Who says you have to go to Europe for nice roads?
Whenever people talk about the best driving roads in the world, the first to come to mind are the amazing routes seen on Top Gear that look an absolute dream to drive, like the Stelvio Pass and Transfagarasan Highway. But we wondered if the United States was home to any roads that would be considered "perfect driving roads." We decided to look for US roads with amazing scenery, lots of turns, elevation changes, and the most important thing, very little traffic. These are the five amazing roads that we found.
Pikes Peak is known for many things. Car enthusiasts know it for the famous Pikes Peak Hill Climb, one of the toughest races in the country. Part of the fun is the sense of danger that accompanies driving a mountain road with almost no runoff. Even professional racing drivers like Randy Pobst crash there, so we'd bring AWD.
Pikes Peak is located in Colorado and the Hill Climb event is also known as the Race to the Clouds. The route starts on mile seven on the Pikes Peak Highway and spans 12.42 miles with 156 turns and an elevation change of 4,720 feet. It used to be part gravel and part asphalt, but the route has been fully paved since 2011. As we mentioned, this route is not for the faint of heart.
The Tail of the Dragon is one of the most famous driving roads in the US. This route, which is officially known as US 129, stretches 11 miles and packs 318 turns on the border of North Carolina and Tennessee. The road is a great tourist destination for car and motorcycle enthusiasts and is full of awesome road trip stops. The coolest part about this road is a giant metal dragon on the route that everyone gets to take a cool picture with. This road is tons of fun to drive and has possibly the coolest name of any road in the US.

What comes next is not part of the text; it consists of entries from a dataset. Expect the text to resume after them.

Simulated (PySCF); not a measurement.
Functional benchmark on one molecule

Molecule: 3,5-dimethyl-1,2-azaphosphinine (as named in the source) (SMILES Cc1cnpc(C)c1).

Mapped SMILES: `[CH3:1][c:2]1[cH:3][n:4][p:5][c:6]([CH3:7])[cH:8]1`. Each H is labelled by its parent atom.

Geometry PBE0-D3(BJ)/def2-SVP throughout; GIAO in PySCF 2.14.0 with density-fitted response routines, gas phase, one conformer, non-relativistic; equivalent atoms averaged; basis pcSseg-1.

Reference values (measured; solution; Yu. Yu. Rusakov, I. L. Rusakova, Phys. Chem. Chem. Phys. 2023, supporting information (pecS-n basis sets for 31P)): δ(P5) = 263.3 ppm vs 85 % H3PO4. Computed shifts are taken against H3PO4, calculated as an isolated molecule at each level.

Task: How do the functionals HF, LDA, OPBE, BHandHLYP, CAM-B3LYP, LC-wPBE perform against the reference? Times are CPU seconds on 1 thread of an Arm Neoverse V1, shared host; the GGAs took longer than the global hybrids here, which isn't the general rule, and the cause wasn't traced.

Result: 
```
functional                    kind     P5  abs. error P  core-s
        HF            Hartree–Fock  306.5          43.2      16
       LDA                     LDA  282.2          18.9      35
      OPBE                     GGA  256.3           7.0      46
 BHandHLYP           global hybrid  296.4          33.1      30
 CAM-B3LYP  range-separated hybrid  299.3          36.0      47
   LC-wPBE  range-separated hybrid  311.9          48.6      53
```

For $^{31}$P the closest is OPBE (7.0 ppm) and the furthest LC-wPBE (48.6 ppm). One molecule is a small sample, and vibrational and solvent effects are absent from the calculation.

Driving in California is not always thought of as a fun experience, especially near Los Angeles. The traffic is unbearable and the roads are filled with Toyota Priuses. However, there are tons of roads in Califorina that don't really go anywhere. Enthusiasts like Matt Farah take advantage of these roads like Mulholland Highway. The road is known locally as "The Snake," and runs around 50 miles through the Santa Monica Mountains to Highway 1, which is also known as the Pacific Coast Highway. Enthusiasts like Farah wake up bright and early on the weekends to drive this road before everyone else takes their weekend sports cars out for a drive. The PCH may be scenic, but the Snake is for enthusiasts.
Michigan's M119 Highway is one of the hidden gem roads in the US. It is known locally as the "Tunnel of Trees" and is more of a relaxing drive than a full-on thrill ride like other roads on this list. This approximately 27-mile route doesn't have many elevation changes, but it makes up for that with plenty of twists and impressive scenery. The road is surrounded by trees which shroud the route in what seems like a green tunnel. The road is particularly beautiful in the Fall when the leaves start to change colors.
Just because a road is on this list, doesn't mean that it is located in the continental United States. Hawaii Route 200 is locally known as "Saddle Road." It reaches a maximum elevation of 6,632 feet and was once one of the most dangerous paved roads in the world. Rental car companies used to prohibit use of their cars on this road, but improvements have made it much safer. Saddle Road is around 52 miles, and is surrounded by volcanoes on both sides. The scenery on this road includes snow capped peaks, hardened lava, and downhill views of the Pacific Ocean.